There is a useful video below which sets out the status of ‘Criminal rehabilitation’
Individual rehabilitation
‘Rehabilitation’ in this context means that they feel you are not likely to commit new crimes. If you are not eligible to be ‘deemed rehabilitated’ you must apply for individual rehabilitation to enter Canada.
To apply for individual rehabilitation , you must:
show that you meet the criteria
have been rehabilitated, and
be highly unlikely to take part in further crimes
Also, at least five years must have passed since:
the end of your sentence (including probation), and
the day you committed the act that made you inadmissible
You must apply to the Canadian visa office and pay a processing fee. Note: Applications for rehabilitation can take over a year to process, so make sure you plan far enough in advance.
Record suspension
If you have been convicted in Canada and wish to apply for a record suspension, check with the Parole Board or Canada. If you get a Canadian record suspension, you will no longer be inadmissible.
If you received a pardon or a discharge for your conviction in a country other than Canada, check with the visa office closest to you to find out if the pardon is considered valid in Canada. This will help ensure you do not travel to Canada only to be refused entry or subject to other enforcement action.

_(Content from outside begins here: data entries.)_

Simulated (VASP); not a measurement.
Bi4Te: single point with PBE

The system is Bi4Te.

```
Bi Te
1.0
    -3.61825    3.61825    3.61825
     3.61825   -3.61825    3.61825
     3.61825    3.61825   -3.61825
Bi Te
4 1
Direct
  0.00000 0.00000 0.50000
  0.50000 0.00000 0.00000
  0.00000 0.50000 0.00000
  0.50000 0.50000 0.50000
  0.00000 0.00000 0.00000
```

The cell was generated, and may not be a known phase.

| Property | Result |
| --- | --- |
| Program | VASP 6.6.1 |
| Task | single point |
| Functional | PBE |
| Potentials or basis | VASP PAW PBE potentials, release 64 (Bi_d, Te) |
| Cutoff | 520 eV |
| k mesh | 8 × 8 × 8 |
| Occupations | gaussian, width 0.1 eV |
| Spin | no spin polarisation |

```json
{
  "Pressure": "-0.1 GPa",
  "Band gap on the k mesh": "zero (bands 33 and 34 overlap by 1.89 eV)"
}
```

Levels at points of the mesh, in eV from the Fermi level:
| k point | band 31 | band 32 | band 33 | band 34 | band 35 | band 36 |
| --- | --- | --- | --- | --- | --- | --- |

In the UK, once a conviction is spent, you become ‘deemed rehabilitated’ under the Canadian process (see above).
Temporary resident permit
A temporary resident permit lets you enter or stay in Canada if:
it has been less than five years since the end of your sentence, or
If you have a valid reason to travel, but you are inadmissible, they may still issue a temporary resident permit. Even if the reason you are inadmissible seems minor, you must show that your visit is valid.
An article about travel restrictions based on a criminal record can be found on the Collateral Consequences Resource Center website. Although this is written with an American audience in mind, the information is still relevant to travellers from the UK.
Personal experiences
The personal stories below have been posted on theRecord, our online magazine.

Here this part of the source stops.